There's some good things happening... and some bad things happening. Below you'll find the 3 Worst Development Trends in Panama, and the 3 Best. Bad news first.

Worst Development Trends

Towers – Flip through a real estate magazine in Panama and it may be difficult to distinguish which projects are intended for the city and which are on the beach. Coastal property is relatively abundant and affordable in Panama, so there is no reason a developer needs to create such high-density to make a satisfactory return. A vacation home is not a commodity and should be differentiated by responding to the place in which it is located. Panama has amazing natural features that will be destroyed if the coastlines are filled with towers, masking the gorgeous beaches, looming volcanoes, and lush jungle.

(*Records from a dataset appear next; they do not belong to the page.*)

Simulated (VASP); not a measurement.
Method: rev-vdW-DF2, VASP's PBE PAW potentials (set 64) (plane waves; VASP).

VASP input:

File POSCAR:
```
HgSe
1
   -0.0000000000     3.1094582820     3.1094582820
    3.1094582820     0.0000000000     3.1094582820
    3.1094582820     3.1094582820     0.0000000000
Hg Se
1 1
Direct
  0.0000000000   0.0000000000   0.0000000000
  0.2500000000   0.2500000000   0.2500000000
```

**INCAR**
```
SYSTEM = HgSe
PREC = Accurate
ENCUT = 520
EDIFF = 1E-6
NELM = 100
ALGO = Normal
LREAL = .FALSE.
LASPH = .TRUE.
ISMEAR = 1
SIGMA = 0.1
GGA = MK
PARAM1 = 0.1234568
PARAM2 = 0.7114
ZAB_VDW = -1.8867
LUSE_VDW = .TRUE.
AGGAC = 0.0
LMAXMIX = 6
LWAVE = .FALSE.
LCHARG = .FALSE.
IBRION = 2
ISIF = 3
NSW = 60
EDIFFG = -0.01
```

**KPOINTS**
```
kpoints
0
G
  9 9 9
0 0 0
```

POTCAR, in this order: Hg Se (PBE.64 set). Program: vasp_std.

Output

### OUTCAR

Investor-Targeted Condo Hotels – There are multiple projects in Panama that are targeting investors (they are also often towers) who are promised a certain return on their investment which will be realized through rental income. I am surprised that so many people are still pitching this idea and even more surprised that so many people are still buying this idea (it’s so Miami 2007). On paper, it all seems to make a lot of sense, but in reality, the hotel component of the plan is an afterthought. The building doesn’t function like a hotel and the management operates the project like a condo, not a hotel. Maybe there are too few appropriate services, maybe the marketing budget is too small, or perhaps these condo hotels are too far outside the trodden tourist path. Whatever the reason, these places are vacant. I have been to several of these projects in Central America, sold to foreign investors, and I found them utterly empty. People want to escape on vacation but they still need to feel connected. Empty resorts are lifeless and stale. The condo hotel concept can be a great way to supplement the cost of owning a vacation home, but the expectations should be reasonable and the project should have the amenities, services, marketing, and management experience of a successful resort.

Design Imports – I will admit that Panama’s signature design style isn't easy to distinguish. Nor is it necessarily the most visually appealing, but that doesn’t mean that inspiration needs to come from another part of the world, be it Tuscany or Copenhagen. More and more, travelers are seeking authentic experiences and want to feel immersed in the unique culture of a place. If they want Bali, they’ll go to Bali. Resorts in Panama should feel like they’re in Panama, whether the architecture is inspired by nature, the seven indigenous tribes, the Spanish settlers, or the American canal operations. The country has plenty of rich influences.

Best Development Trends

Sustainability – It’s pretty obvious that sustainable development is more than a trend: it is essential to survival. And multiple resort developments are responding. Some use rainwater catchment, fallen timbers, and solar power. When evaluating a project for sustainability, the consumer needs to be aware that many developers are jumping on the green bandwagon but can’t justify their claims. Buyers need to be skeptical and well-versed in truly sustainable practices and marketing terms such as "Carbon Neutral."

Adaptive Reuse – Although mostly occurring in urban environments, many existing buildings are being renovated to serve as accommodations for travelers. Whether an old building in historic Casco Viejo or a 1960s concrete tower, these new hotels keep the city from filling up with abandoned buildings, and they also save construction materials. There are many small, decrepit resorts in Panama that have the potential to be adapted for a new life.

Immersion in Nature – One of Panama’s greatest assets is the country's abundance of natural beauty, on land and at sea. Developers are finally realizing that resort-goers want to be close to this nature, to be able to share unfettered experiences with nature. You can now stay in a cabin in the cloud forest, steps from trails and streams. Or you can spend the night a few feet above the Caribbean Sea in a bungalow right on the water. These are the most memorable places you will ever travel to, creating stories to share with others, expanding Panama’s tourist reach.

Isla Palenque Sunset, Panama

As Panama’s resort developers begin to create what the sophisticated international traveler is looking for, the country’s prominence in the worldwide tourism market will grow, bringing increased revenue and opportunity.